Coffee culture has exploded in Northern Ireland over the last 12 months.
Coleraine cafe Lost and Found has position itself at the forefront of the rise in popularity of speciality coffee shops.
The Queen Street coffee shop - which was once the site of Moody's grocery store - is the work of two couples, Dave and Emily Lynas, and Dan and Kathleen Hutchinson.
The four have now announced that the cafe, which celebrated its first birthday last month, is doubling in size by opening upstairs to meet the growing demands of coffee culture and the North Coast's summer season.
Mr Lynas said that customers were travelling from all over Northern Ireland to try out the cafe, so that it has had to expand.
He said: "A big part of it was we had outgrown the space. We find at the weekends we're just rammed.
"We have customers driving up from Belfast a lot, and we want to be able to cater for them."
Capacity in the cafe will double from 35 to 70.
Mr Lynas said: "The nature of where we are on the North Coast is a totally seasonal thing.
"Right now in the winter months our downstairs is probably the correct capacity for the town, but as soon as March and decent weather begins there is a whole influx of people."
The coffee shop can now rent out upstairs for private functions and its own coffee-related events.
Architecture firm Oscar and Oscar was brought in to design upstairs after their work on the lower part of the building.

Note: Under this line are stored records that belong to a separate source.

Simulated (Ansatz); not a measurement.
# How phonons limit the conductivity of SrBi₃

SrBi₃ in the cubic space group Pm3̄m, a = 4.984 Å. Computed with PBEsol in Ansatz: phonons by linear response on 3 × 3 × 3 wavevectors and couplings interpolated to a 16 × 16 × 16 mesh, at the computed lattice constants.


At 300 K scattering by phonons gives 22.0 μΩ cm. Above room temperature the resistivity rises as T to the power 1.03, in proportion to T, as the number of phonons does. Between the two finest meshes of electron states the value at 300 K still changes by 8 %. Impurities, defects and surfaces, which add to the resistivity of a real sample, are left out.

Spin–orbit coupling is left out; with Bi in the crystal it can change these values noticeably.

The duo, who specialise in reclamation work, has also worked on Belfast restaurants Howard Street and OX, and Harry's Shack on Portstewart Strand. The upstairs has also been made over with furniture reclaimed from University College Dublin - the downstairs already features tables from the university.
Mr Lynas said: "They closed three or four lecture theatres and Oscar & Oscar got most of the gear.
"It's beautifully aged pine shelving, which has worked out really well.
"Then the tables will be made from the same, old reclaimed lecture benches."
The upstairs will also feature larger tables seating eight or nine people in order to lend a feeling of community to the space.